On Thursday 23 October, the heads of state or government of the countries of the European Union will take stock of the financial and military situation in Ukraine, which has been facing Russian aggression since February 2022. This discussion will take place in the presence of the Ukrainian President, Volodymyr Zelensky, but in the absence of the Hungarian Prime Minister, Viktor Orbán, who has an engagement in his country until the afternoon for the commemorations of the 1956 ‘Hungarian Revolution’.
As has been the case for several European summits, the conclusions of the European Council on Ukraine will be ratified by the twenty-six Member States, without Hungary.
The text of the conclusions on Ukraine has been stabilised, apart from the part concerning the new macro-financial loan (‘Reparation Loan’), with a potential value of €140 billion, which Europe could grant to Kyiv for the Ukrainians to honour their budgetary commitments and continue the war effort. This loan would be granted by mobilising almost €200 billion of Bank of Russia assets frozen in the EU within the Euroclear clearing house, based in Belgium. It would only be repaid by Ukraine once Russia had paid it war reparations at the end of hostilities, an approach which presupposes the periodic renewal of European sanctions (see EUROPE 13720/4).

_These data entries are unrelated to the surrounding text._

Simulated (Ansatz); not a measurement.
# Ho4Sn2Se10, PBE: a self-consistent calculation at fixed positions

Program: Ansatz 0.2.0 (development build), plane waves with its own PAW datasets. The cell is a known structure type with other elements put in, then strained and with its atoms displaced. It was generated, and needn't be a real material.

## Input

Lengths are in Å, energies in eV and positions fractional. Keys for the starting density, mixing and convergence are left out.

The aim of the President of the European Council, António Costa, is for the European Council to lay down the key principles of the ‘Reparation Loan’ so that the European Commission can present a proposal as soon as possible.
According to several diplomatic sources, Belgium remains very concerned. It is calling for the loan to be backed by robust guarantees from the EU budget and/or the Member States, given that the sums involved represent more than a quarter of the Belgian budget. The problem is that Hungary is refusing to take part, pointing to the risk of Russia retaliating against national assets, and which would entail committing guarantees equivalent to its share of the EU budget.
A second difficulty lies in assessing the risks, in particular that of Russia, which has signed a bilateral investment treaty with Belgium, taking commercial and economic reprisals against Brussels in response to the mobilisation of Russian public assets.
Furthermore, the Member States are not on the same wavelength regarding the nature of the military purchases that Ukraine should make with the future loan. France is campaigning for a European preference for these purchases. “But we all know that there is some stuff that Europe cannot make with such short notice”, said a European source on Wednesday 22 October.
Finally, the EU will have to continue its efforts to ensure that its G7 partners, where Russian public assets are held, agree to grant a loan to Ukraine under the same conditions.
Military support. European leaders are also expected to stress the need to step up efforts to meet Ukraine’s urgent military and defence needs, particularly in terms of air defence and anti-drone systems and large-calibre munitions.
“It is crucial to speed up efforts to support, develop and invest more in the Ukrainian defence industry”, they will add, according to a draft of the European Council’s conclusions. According to one European source, 64% of the support given to Ukraine comes from four Member States and the United Kingdom.
Following Andrej Babiš’ victory in the October parliamentary elections, the Czech authorities and the Commission met on Wednesday to review the governance of the Czech initiative for the production of large-calibre ammunition, which reached 1.4 million units at the end of October.
Finally, condemning the intensification of Russian attacks on Ukraine’s energy sector, the European Council will call for the mobilisation of all efforts to help urgently meet immediate needs following the attacks and to strengthen the country’s preparations for winter.
19th sanctions package. European leaders are also likely to welcome the adoption of the 19th package of sanctions against Russia and reiterate in their conclusions that they are prepared to increase pressure on the country.
On the evening of Wednesday 22 October, Slovakia, which had been blocking the adoption of the package, announced to the Danish Presidency that it was in a position to lift its reservation on the 19th package. A written EU Council approval procedure was immediately launched. Unless there are any objections, the package will be officially adopted before the start of the European Council on Thursday. The new measures focus on energy, particularly LNG, the ‘shadow fleet’, finance, and trade (see EUROPE 13713/1).
Slovakia, which did not oppose the content of the package, wanted proposals to address the negative impact of the EU’s climate targets on car manufacturers and ways to combat high electricity prices before giving its approval for adoption. The letter on competitiveness from European Commission President Ursula von der Leyen is likely to provide guarantees (see EUROPE 13734/13). On Wednesday, a European source said that work on a 20th package of sanctions should begin before the end of the year.
The European Council is also expected to call for further measures to disrupt the operation of the Russian ‘shadow fleet’, including “strengthening the enforcement of environmental and maritime safety standards and stepping up cooperation with flag states” (see EUROPE 13734/7).